I am proud of my associations with Yemen which span many years. As a boy, I learned to play the tune "The Barren Rocks of Aden" on the bagpipes. At that time I didn’t really know much about Aden other than that there were a lot of soldiers there and that there were beautiful dhows sailing in its waters, to judge from the Aden Protectorate postage stamps in my collection. I knew too that there was a strong British maritime connection from the tales I heard from ships engineers who called on my father when they returned home to Clydeside. I later saw another side of that maritime link when my family moved to Cardiff and we found the Yemeni community there.

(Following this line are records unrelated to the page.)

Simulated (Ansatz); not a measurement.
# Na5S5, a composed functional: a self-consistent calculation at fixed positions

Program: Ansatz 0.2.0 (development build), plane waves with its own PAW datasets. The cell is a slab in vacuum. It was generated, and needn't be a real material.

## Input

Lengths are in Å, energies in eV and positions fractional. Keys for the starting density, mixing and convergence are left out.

My first visit to the shores of Yemen was a brief one, as a traveller on the old P. & O. liner, Arcadia, returning to England at the end of my first tour in the Gulf in 1963. The rugged beauty of Jebel Shamsan dominating the bay as we sailed into the harbour in the early morning light is a sight which I, and doubtless countless other seafarers, vividly remember. I little thought that 25 years later I would return and climb to its summit. Or that I would become so fond of this country and its people.

Before then, however, I had a brief interlude in Sana’a in early 1972, not long after Britain and the Yemen Arab Republic re-established diplomatic relations. In that short six weeks stay I discovered the splendours of its old city and the astonishing beauty of the nearby countryside. I was sad to leave before I had a chance to explore it more fully, despite the fact that at the time travel out of Sana’a was much more restricted than it is today.

I was pleased indeed when I was appointed to be Her Majesty’s Ambassador to the People’s Democratic Republic of Yemen in January 1989. It was a period of great change for the south and I saw it as a fascinating and challenging appointment. I did not at that time know that I would be the last British Ambassador to reside in Aden. My disappointment at having to leave after unification of the two Yemens was considerable. That, I

thought, was the last I would see of a country and a people that I had grown to admire. I was therefore more than ever delighted to be able to return to Sana’a to be accredited as Ambassador to the Republic of Yemen in March this year, a mission which I hope to discharge effectively, building on the strong historic bonds which exist between our two countries.

In this context I am grateful for the opportunity to make this contribution to the new journal of the British-Yemeni Society. I hope that the Society will become the firm base in Britain for the active promotion of cultural, social and historical links between all who are interested in this corner of Arabia. The Society seems to me to have got off to a very good start. But it can only succeed in its objectives with the full and energetic interest and participation of its membership. I am sure this exists and I wish it every success in its endeavours to promote wider understanding between Britain and Yemen at all levels.